I’ve always labeled myself as a daddy’s girl. The first poem of mine that ever got published in a book was about my father. I’ve realized, I write a lot about my father and not enough about my mother. And although my daddy’s birthday is a day before mothers’ day, let me take this time to shift the limelight to my mother and write about the woman who, for nine long months, carried my soul inside her.
She’s definitely one of my favorite people in the world. Most of the time, anyway. How she manages to keep this household together is still a mystery to me. She complains about how we don’t know the value of money and how we should stop asking her for things. But this is the same woman who takes her family to the mall and makes sure that everyone goes home with something. This is the same woman, who makes sure the pantry is filled with our favorite food. The same woman who used to bring us to National Bookstore after school and let us get as many books as we like.
All of my brothers and I have our own little stories about our mommy. Our mother scoffs at stage parents, when in fact she’s one herself. She’s ever the proud mother, announcing to her friends that his son has won an award. “My eldest, he’s the guitarist of the year, you know.” She always reprimands my older brother because he gets home so late from gigs. But she’s the first to say, “Oh my son’s part of a rock band. Buy their album!” She’s the hardest to please when it comes to academics. “What, a 2.5? Ok, better luck next time,” that’s what she told my younger brother who was just a freshman in UP. “Cum Laude lang?” she told me, when I told her about graduating. The next minute though, you’ll hear her tell someone about how his son passed both Ateneo and UP. “BAA is a double quota course!” Or how her daughter graduated with honors from UP. She’ll be asked by my youngest brother if she loves him and she won’t answer. In another attempt, my younger brother will text her “I love you, mom.” To which she’ll reply, “Luv u 2”
There are more of those that I’ve got locked in memory. And sometimes I worry if I’ll start forgetting them.
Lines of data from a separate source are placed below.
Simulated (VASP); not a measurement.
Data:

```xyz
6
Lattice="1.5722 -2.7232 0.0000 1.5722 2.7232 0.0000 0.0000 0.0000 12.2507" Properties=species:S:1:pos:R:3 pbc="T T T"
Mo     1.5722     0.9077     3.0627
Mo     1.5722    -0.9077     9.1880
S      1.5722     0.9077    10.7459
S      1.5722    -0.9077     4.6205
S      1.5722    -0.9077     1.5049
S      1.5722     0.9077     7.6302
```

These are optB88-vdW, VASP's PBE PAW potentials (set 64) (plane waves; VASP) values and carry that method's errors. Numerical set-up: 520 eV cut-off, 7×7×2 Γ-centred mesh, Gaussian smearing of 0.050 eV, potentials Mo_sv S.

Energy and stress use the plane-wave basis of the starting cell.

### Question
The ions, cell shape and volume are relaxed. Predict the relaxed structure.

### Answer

My relationship with my mom is far from perfect. I used to think we’d reach some sort of Rory-Lorelai Gilmore state in some point in our lives. There are a lot of things we don’t agree on. But at the end of the day, I know she’s still the one who’ll go into my room to close the lights before I go to bed. In the morning, she’ll be the one to close the aircon, prompting me to wake up. She’ll be the one experimenting in the kitchen once in a blue moon and will cook something over and over once she gets it perfect. She'll be the one with the bead jewelry empire in the near future who will make me pretty jewelry and hairbands on a whim.
She’ll always be my mother. And if there have been things I’ve done that hurt her, I’m sorry. I don't mean to. I never mean to.
I love you, mom. I can be a mommy’s girl, too.